The confidence sort is very interesting. So, why shouldn't you use other algorithms you know about for comment ranking?
Randall argues that using the naive ranking algorithm (
ranking = upvotes - downvotes
that reddit uses fortop
) for comments isn't that smart since it seems to be heavily biased towards comments posted early, because they are usually at the top, and people usually only read the comments at the top and the top comments' child comments, so their upvotes usually go to these comments only. The newer ones never see the light of day."reddit is heavily biased toward comments posted early. When a mediocre joke gets posted in the first hour a story is up, it will become the top comment if it's even slightly funny. [...] The reason for this bias is that once a comment gets a few early upvotes, it's moved to the top. The higher something is listed, the more likely it is to be read (and voted on), and the more votes a comment gets. It's a feedback loop that cements the comment's position, and a comment posted an hour later has little chance of overtaking it - even if people reading it are upvoting at a much higher rate." -- https://redditblog.com/2009/10/15/reddits-new-comment-sorting-system/
Using the hot algorithm for comments is not a good idea either. After all, comments don't need to "churn" over time and you don't need to have new comments at the top because people usually read a post's comments only once. We just want what we consider to be the "most relevant" or "best" commments on top, as decided by the community in question using their own feedback.
Sure, if you are talking about KhanaBot reviews, then you would find that using "hot" ranking may be better than "best", because you need to know the newer information. And yet, insightful reviews would fall down after a while.
"The idea was that it would make comments lose position after a certain time, but this led to even good comments dropping down to the bottom, and if you returned to the post in a day or two the ordering was completely nonsensical." -- https://redditblog.com/2009/10/15/reddits-new-comment-sorting-system/
"In a comment system you want ot rank the best comments highest regardless of their submission time." -- https://medium.com/hacking-and-gonzo/how-reddit-ranking-algorithms-work-ef111e33d0d9
If the above line is true for your system, then the confidence ranking algorithm is for you.
And so we have what reddit calls the "best" sort. What you would better call the "confidence" ranking, since it is based on the "Wilson score confidence interval for a Bernoulli parameter".

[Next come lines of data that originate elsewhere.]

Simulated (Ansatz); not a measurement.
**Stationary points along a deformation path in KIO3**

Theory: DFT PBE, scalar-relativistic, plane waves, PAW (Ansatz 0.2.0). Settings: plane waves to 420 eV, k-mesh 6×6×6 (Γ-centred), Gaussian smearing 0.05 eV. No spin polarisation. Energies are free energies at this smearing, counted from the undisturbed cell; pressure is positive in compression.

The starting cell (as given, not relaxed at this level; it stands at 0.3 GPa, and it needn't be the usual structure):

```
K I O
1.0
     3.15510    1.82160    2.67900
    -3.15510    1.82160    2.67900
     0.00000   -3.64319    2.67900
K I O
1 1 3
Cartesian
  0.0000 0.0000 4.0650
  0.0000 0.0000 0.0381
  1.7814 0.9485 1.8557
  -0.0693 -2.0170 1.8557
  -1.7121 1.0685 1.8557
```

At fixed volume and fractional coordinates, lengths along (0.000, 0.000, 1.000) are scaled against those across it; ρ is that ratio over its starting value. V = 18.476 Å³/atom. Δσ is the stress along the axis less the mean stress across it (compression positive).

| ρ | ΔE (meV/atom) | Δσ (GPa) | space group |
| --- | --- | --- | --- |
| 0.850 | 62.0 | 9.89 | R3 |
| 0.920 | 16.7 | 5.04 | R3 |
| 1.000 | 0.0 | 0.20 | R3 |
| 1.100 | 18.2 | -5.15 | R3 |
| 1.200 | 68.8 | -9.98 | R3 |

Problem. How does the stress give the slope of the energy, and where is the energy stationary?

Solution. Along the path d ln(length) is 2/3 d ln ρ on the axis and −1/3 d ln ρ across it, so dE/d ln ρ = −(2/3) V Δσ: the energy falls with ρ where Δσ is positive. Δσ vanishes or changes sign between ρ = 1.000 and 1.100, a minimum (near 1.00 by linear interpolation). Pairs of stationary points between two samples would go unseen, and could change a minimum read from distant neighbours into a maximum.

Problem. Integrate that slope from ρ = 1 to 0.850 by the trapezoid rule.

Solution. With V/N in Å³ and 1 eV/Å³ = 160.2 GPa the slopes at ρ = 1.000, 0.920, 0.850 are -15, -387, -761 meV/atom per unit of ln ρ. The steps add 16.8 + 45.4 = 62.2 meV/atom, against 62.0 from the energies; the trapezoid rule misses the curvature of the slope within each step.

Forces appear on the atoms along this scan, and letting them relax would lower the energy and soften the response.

So how does this confidence ranking algorithm work?
Let's start with the algorithm.
This formula is basically calculating the lower bound of the Wilson score confidence interval for a Bernoulli parameter.
You can't use this for a 5-star scale unless you convert those 5 star ratings into binary upvotes and downvotes.
There is obviously no effect of submission time here - it doesn't take any such input after all. Plus it is much better at responding to smaller samples of feedback which helps newer comments get to their "true" ranking (here defined by the fraction of positive ratings with respect to total ratings, eventually acheived) much faster.
The more votes, the closer the confidence ranking algorithm gets to more accurately estimating the actual ranking (as defined in the paragraph above).
There is a theory that a more accurate version of the confidence sort would be to also take into account all the people that declined to rate. I am unsure of this: how would you weight those non-ratings?
"Indeed, it may be more useful in a "top rated" list to display those items with the highest number of positive ratings per page view, download, or purchase, rather than positive ratings per rating. Many people who find something mediocre will not bother to rate it at all; the act of viewing or purchasing something and declining to rate it contains useful information about that item's quality." -- www.evanmiller.org/how-not-to-sort-by-average-rating.html
References for confidence ranking: www.evanmiller.org/how-not-to-sort-by-average-rating.html https://redditblog.com/2009/10/15/reddits-new-comment-sorting-system/ https://medium.com/hacking-and-gonzo/how-reddit-ranking-algorithms-work-ef111e33d0d9
The consequence of a time based ranking algorithm (reddit, HN) is that there exist certain optimal submission times, where your article gets a boost compared to other articles.
It is easier to understand when you take into account the converse: "Wall-clock hours penalize an article even if no one is reading (overnight, for example). A time denominated in ticks of actual activity (such as views of the 'new' page, or even upvotes-to-all-submissions) might address this." -- https://news.ycombinator.com/item?id=1781013
"Without checking the actual numbers, consider a contrived example: Article A is submitted at midnight and 3 votes trickle in until 8am. Then at 8am article B is submitted. Over the next hour, B gets six votes and A gets 9 votes. (Perhaps many of those are duplicate-submissions that get turned into upvotes.) A has double the total votes, and 50% more votes even in the shared hour, but still may never rank above B, because of the drag of its first 8 hours." -- https://news.ycombinator.com/item?id=1781013
Another consequence of a time based ranking algorithm is that the flurry of activity right after the post is submitted is crucial.
"An article that misses its audience first time through - perhaps due to (1) [non optimal submission time] or a bad headline - may never recover, even with a later flurry of votes far beyond what new submissions are getting." -- https://news.ycombinator.com/item?id=1781013
The reddit inflation approach to create a decay is supposedly better than HN because it "plays nicely with database indexes", according to an HN user. I don't get what this means, but it seems important.
Ah, see, if you use an HN style decay over time of post ranking, you need to update the database with the new score of all the posts as time passes to decay it. Now that is inefficient.